I have json files in below format, some are empty and some have records:
{"result": []}
or
{"result": [{"approval": "Approved", "opened_at": "02/06/2023 18:49:18", "state": "Work in Progress", "sys_id": "73a6167b1b83a51"}, {"approval": "Approved", "opened_at": "07/11/2023 13:19:38", "state": "Open", "sys_id": "4bfd299371d4b41"}, .......]}
If the json has 'sys_id' column, then it should print sys_id available, else print empty json
I tried this, but each time I only get output as empty list, even if the sys_id is avaiable.
import json
import pandas as pd
from pandas.io.json import json_normalize
spark.conf.set("spark.sql.legacy.json.allowEmptyString.enabled", True)

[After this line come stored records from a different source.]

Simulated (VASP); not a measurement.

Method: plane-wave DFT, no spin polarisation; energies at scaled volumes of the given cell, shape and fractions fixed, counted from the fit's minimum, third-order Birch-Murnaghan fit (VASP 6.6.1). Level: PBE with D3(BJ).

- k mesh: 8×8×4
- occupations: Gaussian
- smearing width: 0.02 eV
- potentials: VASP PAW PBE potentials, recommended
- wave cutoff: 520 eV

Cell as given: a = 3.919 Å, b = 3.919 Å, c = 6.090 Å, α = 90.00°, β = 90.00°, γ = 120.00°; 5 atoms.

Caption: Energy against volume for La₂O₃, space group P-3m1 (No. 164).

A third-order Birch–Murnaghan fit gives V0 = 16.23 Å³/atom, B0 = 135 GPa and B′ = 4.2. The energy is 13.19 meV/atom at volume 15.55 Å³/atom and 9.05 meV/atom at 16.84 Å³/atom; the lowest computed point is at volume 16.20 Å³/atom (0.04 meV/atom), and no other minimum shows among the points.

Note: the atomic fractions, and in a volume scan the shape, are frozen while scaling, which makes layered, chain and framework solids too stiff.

file "/dbfs/mnt/landing/2023/sample.json"
with open(file) as f:
data = json.load(f)
res = pd.json_normalize(data)
if 'sys_id' in data:
print("sys_id available")
else:
print("empty list")
It seems like the issue in your code is that you're checking if the string 'sys_id' is in the JSON data, which is not what you want. Instead, you should check if the key 'sys_id' is present in the JSON object
import json
import pandas as pd
with open('/dbfs/mnt/landing/2023/sample.json') as f:
data = json.load(f)
# Check if 'result' is a non-empty list
if 'result' in data and isinstance(data['result'], list) and len(data['result']) > 0:
for item in data['result']:
if 'sys_id' in item:
print(f"sys_id available: {item['sys_id']}")
else:
print("empty list")